MCHENRY, N.D. – There were no known witnesses when Shannon Brandt and Cayler Ellingson got into an argument in the blurry hours after last call at Buck's n Doe's Bar & Grill in September. And no one but Brandt could say with certainty what led him to run over Ellingson with his Ford Explorer, crushing him to death in a gravel alley.
But the people of McHenry, a town of 64 in sparsely populated Foster County, North Dakota, have gotten used to hearing from people who think they know.
They include former President Donald Trump, who denounced the killing of Ellingson, an 18-year-old recent high school graduate, at the hands of a "deranged Democrat maniac who was angry that Cayler was a Republican" in a Truth Social post. Rep. Marjorie Taylor Greene of Georgia described Brandt on Twitter as a "Democrat political terrorist" and cited the case as evidence that "Democrats want Republicans dead, and they've already started the killings."

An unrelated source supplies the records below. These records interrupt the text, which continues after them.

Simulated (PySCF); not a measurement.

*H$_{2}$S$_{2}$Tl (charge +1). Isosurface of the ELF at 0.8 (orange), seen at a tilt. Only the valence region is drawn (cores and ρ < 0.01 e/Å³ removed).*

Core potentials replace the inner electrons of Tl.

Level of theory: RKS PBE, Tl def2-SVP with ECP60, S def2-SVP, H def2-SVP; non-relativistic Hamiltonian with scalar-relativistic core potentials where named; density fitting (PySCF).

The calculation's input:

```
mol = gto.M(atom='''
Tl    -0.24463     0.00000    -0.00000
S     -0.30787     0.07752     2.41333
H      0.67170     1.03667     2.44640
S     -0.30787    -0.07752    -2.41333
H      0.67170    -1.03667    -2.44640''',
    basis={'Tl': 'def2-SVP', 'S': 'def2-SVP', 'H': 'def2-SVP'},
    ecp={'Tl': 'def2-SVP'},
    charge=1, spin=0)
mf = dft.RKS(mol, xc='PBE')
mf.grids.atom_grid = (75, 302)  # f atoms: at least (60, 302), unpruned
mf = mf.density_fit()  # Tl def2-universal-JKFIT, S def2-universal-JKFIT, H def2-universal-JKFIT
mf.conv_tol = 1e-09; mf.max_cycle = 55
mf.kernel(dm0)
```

Trump and Greene were among a chorus of Republican politicians — including several members of Congress and the attorney general of North Dakota — who rushed to condemn Brandt. They relied on a handful of early news stories that cited a state highway patrol officer's report, which suggested Brandt killed Ellingson because he believed he was a "Republican extremist."
That claim, made weeks before the midterm elections, ignited a brief national political firestorm. Republican politicians and right-wing media figures claimed that Brandt had been inspired by President Joe Biden's recent warnings about "extremism" in the Republican Party. They complained that news media coverage of political violence willfully ignored instances when the assailants were Democrats.
But the episode quickly became an example of another media phenomenon: the distortion of complex, painful events to fit an opportune political narrative.
Although evidence in the case suggests the two men argued about politics that night, law enforcement officials concluded quickly that the killing was not politically motivated. The prosecutor for Foster County who brought the charges never accused Brandt of running over Ellingson because of political beliefs.
Acquaintances and a family member could not recall Brandt, a 42-year-old welder with no history of party registration, expressing political views.